With the US economy close to full employment and inflation headed toward the Federal Reserve’s 2 percent goal, it “makes sense” for the US central bank to gradually lift interest rates, Reuters reports, citing Fed chair Janet Yellen.
“Waiting too long to begin moving toward the neutral rate could risk a nasty surprise down the road — either too much inflation, financial instability, or both,” Yellen told the Commonwealth Club of California in San Francisco.
“In that scenario, we could be forced to raise interest rates rapidly, which in turn could push the economy into a new recession.”

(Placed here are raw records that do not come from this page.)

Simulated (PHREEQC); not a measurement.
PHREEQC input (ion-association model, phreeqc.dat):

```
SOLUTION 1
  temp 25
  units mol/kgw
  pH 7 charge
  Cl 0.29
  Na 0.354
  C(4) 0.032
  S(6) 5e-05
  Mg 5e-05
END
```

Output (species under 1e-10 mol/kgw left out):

The Fed raised short-term rates last month for only the second time since the 2007-2009 financial crisis, when it slashed rates to near zero and began buying massive amounts of Treasuries and mortgage-backed securities to push down long-term borrowing costs.
The rate increase in December reflected confidence the U.S. economy will continue to recover, Yellen said.
The Fed chief said that she and other Fed policymakers expected the central bank to lift its key benchmark short-term rate “a few times a year” through 2019, putting it near the long-term sustainable rate of 3 percent.
That pace could change depending on how the outlook for the economy develops, Yellen said.
“The economy is vast and vastly complex, and its path can take surprising twists and turns.”
Benchmark US Treasury yields rose and the dollar strengthened after the remarks. Yellen said asset valuations including stock prices in part reflect expectations that the Fed will normalize rates faster than other central banks.